West Ham United’s U12s enjoyed a successful weekend away at the Premier League’s Truce Tournament in Ypres as they topped their group in Belgium before weather halted play.
The semi-finals and final of the annual competition, which is held in memory of the Christmas Day truce which took place during WWI between the Allied forces and Germany, could not be staged due to the adverse weather conditions which were also felt back in the United Kingdom.
The Hammers could look back on the tournament with pride, however, having finished level on points at the top of their group with fellow English sides Brighton and Hove Albion and Manchester United, though the east Londoners beat clubs to the summit on goal difference.

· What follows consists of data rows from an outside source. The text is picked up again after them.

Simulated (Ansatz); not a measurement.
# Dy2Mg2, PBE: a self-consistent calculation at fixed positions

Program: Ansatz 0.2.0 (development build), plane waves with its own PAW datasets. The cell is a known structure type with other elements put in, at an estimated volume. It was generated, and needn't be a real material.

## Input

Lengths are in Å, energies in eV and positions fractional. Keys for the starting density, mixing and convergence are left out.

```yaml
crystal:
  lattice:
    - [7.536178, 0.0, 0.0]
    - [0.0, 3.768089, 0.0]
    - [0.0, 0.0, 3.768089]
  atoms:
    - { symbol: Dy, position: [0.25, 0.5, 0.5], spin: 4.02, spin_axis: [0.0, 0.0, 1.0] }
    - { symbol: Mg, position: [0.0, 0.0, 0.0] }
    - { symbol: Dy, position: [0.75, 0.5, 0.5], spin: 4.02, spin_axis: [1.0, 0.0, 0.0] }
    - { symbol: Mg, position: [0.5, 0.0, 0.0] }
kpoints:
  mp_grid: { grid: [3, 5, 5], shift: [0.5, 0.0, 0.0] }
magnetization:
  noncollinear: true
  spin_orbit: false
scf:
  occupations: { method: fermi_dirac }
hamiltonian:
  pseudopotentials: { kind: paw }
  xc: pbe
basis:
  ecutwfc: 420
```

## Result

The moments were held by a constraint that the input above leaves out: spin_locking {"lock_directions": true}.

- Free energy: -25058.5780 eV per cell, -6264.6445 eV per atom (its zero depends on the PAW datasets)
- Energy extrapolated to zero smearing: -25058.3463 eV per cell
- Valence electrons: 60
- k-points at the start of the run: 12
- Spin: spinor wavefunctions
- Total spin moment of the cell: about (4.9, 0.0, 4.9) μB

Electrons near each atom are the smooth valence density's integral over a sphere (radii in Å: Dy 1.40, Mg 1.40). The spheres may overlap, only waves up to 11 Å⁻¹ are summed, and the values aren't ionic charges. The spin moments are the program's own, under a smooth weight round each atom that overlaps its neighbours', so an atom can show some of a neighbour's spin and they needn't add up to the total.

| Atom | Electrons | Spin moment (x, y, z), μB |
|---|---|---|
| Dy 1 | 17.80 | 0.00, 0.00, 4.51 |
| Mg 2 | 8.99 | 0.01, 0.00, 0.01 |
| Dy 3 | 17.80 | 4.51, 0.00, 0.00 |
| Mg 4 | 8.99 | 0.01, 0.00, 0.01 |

The trip was not just about the football, though; players from all clubs visited memorials, cemeteries, trenches and tunnels at the scenes of devastation a century ago, remembering the servicemen who battled.
They were also treated to first hand demonstrations of kit and weapons in use, before they gathered at Menin Gate – in Ypres – to lay a wreath on behalf of the Club.
On the Saturday evening of the weekend, all 12 teams – six from England, one from each of the US and France and two from Germany and Belgium – united to exchange gifts, just as soldiers did over 100 years ago.
Oli Lethbridge, West Ham United Academy Head of Education, was delighted with how the Hammers got on both on and off the pitch out in Belgium.
He said: “It was extremely pleasing to see the boys perform so well on the pitch; they adopted a dedicated and enthusiastic approach to their preparations for the tournament and this was reflected in their performances during the group stages, in which they went unbeaten.
The boys were truly were outstanding young ambassadors for the Club. It was pleasing to see them perform so well and off the pitch, they conducted themselves in a conscientious and professional manner
“It was a good experience for the boys to challenge themselves against some of the best academies in Europe and overcoming different styles of football.
“Throughout the educational aspects of this project, the boys conducted themselves in a conscientious and professional manner. The boys worked extremely hard to raise awareness about the Battle of Passchendaele through the organisation of a Remembrance Service at West Ham Cemetery and the production of a video that told the story of the Battle.
“They engaged with the project fully, understanding the importance of remembering those who had fought in the First World War. This meant that they were fully prepared for the experiences that they faced whilst in Ypres, Belgium.
“They were able to develop their knowledge further by asking the tour guide questions and whilst presenting their work. They truly were outstanding young ambassadors for the Club.”